Do I have any views on the previously unstoppable Building Bridges Initiative being brought to an abrupt halt by a decision in the High Court?

Only this: that I am glad to be living in a country in which even the most bitter and unrelenting political rivals, in the end, have to take their case before a court of law.

This cannot be said of all neighbouring countries.

Here is something else all Kenyans should remember: irrespective of how the all-absorbing battle for the Building Bridges Initiative finally plays out in the Court of Appeal, or the Supreme Court, or the National Assembly, at the end of it all we will still be left wondering how the country can create more jobs for its young people.

Large numbers of unemployed youth in any country are a ticking time bomb and a recipe for instability.

And the tourism sector is one of the areas in which Kenya can create more jobs, as we already have the infrastructure for training and deploying skilled workers in this sector.

Also, we have long gone past the stage where we depend on foreign investors to put up hotels and lodges within Kenyan tourist attractions. Local investors seem to have no difficulty raising the money needed to set up such establishments, where a suitable location can be found.

And it is in the finding of such 'suitable locations' that we run into a problem.

The tricky thing here in Kenya, is how to expand the sector by bringing in more and more visitors, without having a huge negative impact on the environment. And this problem relates primarily to the 'wilderness experience' which many who visit Kenya as tourists look forward to.

The question we have to answer is this: how can we get more 'wilderness' within Kenya?

This is where the concept of the 'conservancy' comes in:

The key drivers in developing the concept of wildlife conservancies on land leased from local communities were a small number of forward-looking safari operators who understood the importance of expanding the area of protected wildlife habitat beyond the parks if the wild animals were to survive in reasonable numbers.

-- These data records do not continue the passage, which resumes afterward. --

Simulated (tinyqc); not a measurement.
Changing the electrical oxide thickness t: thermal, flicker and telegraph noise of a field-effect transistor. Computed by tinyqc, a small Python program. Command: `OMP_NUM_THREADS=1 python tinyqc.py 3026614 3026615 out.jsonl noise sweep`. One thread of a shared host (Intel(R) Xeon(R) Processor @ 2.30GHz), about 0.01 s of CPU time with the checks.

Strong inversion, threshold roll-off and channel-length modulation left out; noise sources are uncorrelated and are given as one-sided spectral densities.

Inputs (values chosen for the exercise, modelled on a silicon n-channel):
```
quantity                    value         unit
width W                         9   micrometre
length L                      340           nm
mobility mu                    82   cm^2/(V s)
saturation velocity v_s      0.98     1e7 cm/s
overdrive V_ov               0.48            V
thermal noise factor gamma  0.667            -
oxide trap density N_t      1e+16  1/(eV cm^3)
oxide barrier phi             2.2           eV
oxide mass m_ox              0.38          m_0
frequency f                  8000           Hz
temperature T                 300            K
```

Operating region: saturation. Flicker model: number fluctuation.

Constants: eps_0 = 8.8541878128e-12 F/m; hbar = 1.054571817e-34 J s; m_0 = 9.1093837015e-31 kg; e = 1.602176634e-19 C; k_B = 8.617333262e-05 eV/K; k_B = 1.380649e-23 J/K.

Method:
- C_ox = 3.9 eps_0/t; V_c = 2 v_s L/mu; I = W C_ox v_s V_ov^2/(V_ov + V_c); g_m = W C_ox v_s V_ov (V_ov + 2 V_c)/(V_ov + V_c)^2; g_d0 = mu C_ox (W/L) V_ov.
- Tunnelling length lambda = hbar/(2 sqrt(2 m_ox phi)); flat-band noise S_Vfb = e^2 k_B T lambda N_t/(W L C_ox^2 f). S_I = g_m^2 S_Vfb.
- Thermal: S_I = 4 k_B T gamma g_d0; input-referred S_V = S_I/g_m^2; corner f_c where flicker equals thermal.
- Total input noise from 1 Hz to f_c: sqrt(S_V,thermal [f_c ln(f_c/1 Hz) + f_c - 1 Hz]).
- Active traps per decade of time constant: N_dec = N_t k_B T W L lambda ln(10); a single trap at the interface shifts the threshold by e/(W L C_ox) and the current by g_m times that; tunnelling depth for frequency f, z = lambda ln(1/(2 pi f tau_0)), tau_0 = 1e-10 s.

They believed that small-scale safari tourism could be used to pay for the lease costs and conservancy running costs and to generate incomes and job opportunities for the landowners, creating a 'win-win' scenario.

One such innovator was Jake Grieves-Cook, former chair of the Kenya Tourism Federation, who came up with the idea of having a maximum of 1 tourist tent to 700 acres of conservancy and a maximum of 12 tents per camp.

This ensured that the form of tourism in the conservancies would be small-scale and tourism density was controlled. And this concept formed the foundation for the Mara-adjacent conservancies like Ol Kinyei Conservancy, Naibosho Conservancy, and Olare Motorogi Conservancy.  

By linking payments to a lease fee per acre instead of an entry fee per tourist, this arrangement ensured that there was no pressure to keep adding more and more tourist camps to increase the income from tourism.

Also, by having payments per acre, the income was evened out across all the months of the year instead of having minimal income for 8 months and then everything coming in during the peak season of three or four months. This steady reliable income was better for the landowners.

A concept such as this, if supported as a matter of official policy, would make it easier for the private sector to create protected wildlife sanctuaries and conservancies outside the small official parks. They could also then find ways of linking them up with corridors and unfenced dispersal areas.

In this way then, would the 'wilderness experience' be extended beyond the national game parks, with clear benefits going directly to the indigenous communities whose group ranches tend to occupy land adjacent to game parks.

This is no easy task, as it involves leasing hundreds of individually owned plots and putting them together to form one or more conservancies. But at this point, it is the only viable way to add hundreds of thousands of acres of protected habitat to the existing game parks.